Fires involving horses tend to be either accidental - wiring faults, lights left on that 'blow' and send a spark onto straw, adjoining haystacks that catch fire, or some idiot who torches a stolen car at the back of a timber building not knowing or caring there are horses in it - - OR - a 'personal grudge' attack. The latter tend to happen more when there have been a few stable fires - some a*sehole who has it in for Joe Bloggs sees a report of a stable fire and suddenly thinks: "That's the way to teach Joe Bloggs a lesson - I'll torch his stables!"
I really don't think many (any) horse owners would torch their stables and horses for the insurance! With the Shropshire case, it was part of a much larger 'crime' - and he at least shot the horses before torching the stables. Crazy he undoubtedly was - but not really 'cruel' in that he didn't want them to suffer death by fire!

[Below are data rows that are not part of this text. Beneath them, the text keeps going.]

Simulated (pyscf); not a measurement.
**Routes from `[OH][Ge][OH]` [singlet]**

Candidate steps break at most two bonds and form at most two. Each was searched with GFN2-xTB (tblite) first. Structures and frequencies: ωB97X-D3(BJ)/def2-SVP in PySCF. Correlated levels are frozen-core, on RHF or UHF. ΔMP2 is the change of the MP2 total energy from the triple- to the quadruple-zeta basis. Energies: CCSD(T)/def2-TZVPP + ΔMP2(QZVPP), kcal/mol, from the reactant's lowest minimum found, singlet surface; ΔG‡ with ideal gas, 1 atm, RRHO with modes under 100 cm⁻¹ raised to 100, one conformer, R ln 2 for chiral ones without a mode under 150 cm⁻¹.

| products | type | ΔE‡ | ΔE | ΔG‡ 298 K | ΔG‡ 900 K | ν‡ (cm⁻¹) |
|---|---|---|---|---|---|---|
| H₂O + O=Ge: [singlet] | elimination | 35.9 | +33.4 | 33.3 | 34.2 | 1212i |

Unfortunately, accidental fires are probably the biggest killers (rather than arson attacks). No-one should get paranoid (unless they have lots of nasty personal enemies) but everyone SHOULD take a good walk around their stables looking for risk areas - frayed wiring, bedding stored close to horses, blocked 'escape routes', etc. A few red buckets filled with sand - and a few extra fire extinguishers (have yours been checked and services recently??) wouldn't go amiss either!